Baba ganoush, a Middle Eastern eggplant- and tahini-based dip, takes on a concentrated smoky flavor when the eggplant is first charred over a gas flame or on the grill (a broiler works, too), then spun in a salad spinner to remove moisture from the flesh. Slowly emulsifying the olive oil with the tahini and eggplant mixture gives this vegan dip a creamy yet varied texture.
This baba ganoush can be made ahead of time and stored in an airtight container in the refrigerator for up to four days. Let it come back to room temperature before serving.
Why It Works
- Charring the eggplant over high heat infuses the baba ganoush with plenty of smokiness.
- A salad spinner is the quickest and easiest way to remove moisture from the cooked eggplant flesh, concentrating its flavor.
- Emulsifying the eggplant, tahini, and olive oil by hand, instead of using a food processor, produces a chunkier dip with pleasant textural contrast.
- Yield:Serves 4 to 6 as an appetizer
- Active time: 15 minutes
- Total time:45 minutes (1 1/2 hours if using a broiler)

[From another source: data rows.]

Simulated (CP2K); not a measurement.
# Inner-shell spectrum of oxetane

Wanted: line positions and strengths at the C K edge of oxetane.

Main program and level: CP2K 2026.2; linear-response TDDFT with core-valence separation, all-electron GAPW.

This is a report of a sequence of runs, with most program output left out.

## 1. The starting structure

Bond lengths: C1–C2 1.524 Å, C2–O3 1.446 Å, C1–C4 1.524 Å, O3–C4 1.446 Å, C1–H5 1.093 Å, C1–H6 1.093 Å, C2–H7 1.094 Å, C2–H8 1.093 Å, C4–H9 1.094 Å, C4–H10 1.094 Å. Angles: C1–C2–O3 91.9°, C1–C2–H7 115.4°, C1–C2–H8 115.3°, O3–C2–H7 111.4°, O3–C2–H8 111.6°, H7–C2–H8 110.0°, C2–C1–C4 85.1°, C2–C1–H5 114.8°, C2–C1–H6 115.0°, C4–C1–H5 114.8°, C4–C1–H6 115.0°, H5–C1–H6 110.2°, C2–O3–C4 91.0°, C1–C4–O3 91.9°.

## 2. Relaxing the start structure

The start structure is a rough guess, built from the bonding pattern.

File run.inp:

- 3 medium Italian eggplants (about 2 pounds/900g total)
- 3 medium cloves garlic, minced
- 2 tablespoons (30ml) juice from 1 lemon, plus more as desired
- 3 tablespoons (45ml) tahini
- 1/3 cup (80ml) extra-virgin olive oil, plus more for serving
- 1/4 cup chopped fresh parsley leaves
- Kosher salt
If Using a Gas Burner or Grill (recommended): Preheat a gas or charcoal grill to medium heat and place eggplants directly over heat source. Cook, turning occasionally with tongs, until eggplants are completely tender and well charred on all sides, 30 to 40 minutes. Wrap with foil and let rest 15 minutes. Continue to step 3.
If Using the Broiler: Adjust rack to 6 inches below broiler element and preheat broiler to high. Place eggplants on a foil-lined rimmed baking sheet. Broil, turning occasionally, until charred on all sides and completely tender, about 1 hour. Eggplants should be very, very tender when cooked. Test near the stem and bottom ends; if a toothpick or skewer meets any resistance, continue cooking. Remove from oven and gather up foil, crimping it around the eggplants to form a sealed package. Let the eggplants rest for 15 minutes. Continue to step 3.
Open foil package. Working with one eggplant at a time, use a sharp paring knife to slit each eggplant open lengthwise. Carefully scoop out soft flesh with a large spoon and transfer to a strainer set in a large bowl. Once all eggplant is scooped, pick out any stray bits of skin and blackened flesh and discard.
Transfer eggplant to a salad spinner, distributing it evenly around the perimeter. Spin gently until all excess moisture is extracted. Discard all drippings, wipe out large bowl, and return eggplant to bowl.
Add garlic and lemon juice to eggplant and stir vigorously with a fork until eggplant breaks down into a rough paste, about 1 1/2 minutes. Stirring constantly and vigorously, add tahini, followed by the olive oil in a thin, steady stream. The mixture should become pale and creamy. Stir in parsley and season to taste with salt, plus more lemon juice if desired.
Transfer to a serving bowl, drizzle with olive oil, and serve with warm pita bread or vegetables for dipping. Baba ganoush can be stored in an airtight container in the refrigerator for up to 4 days. Let baba ganoush warm to room temperature before serving.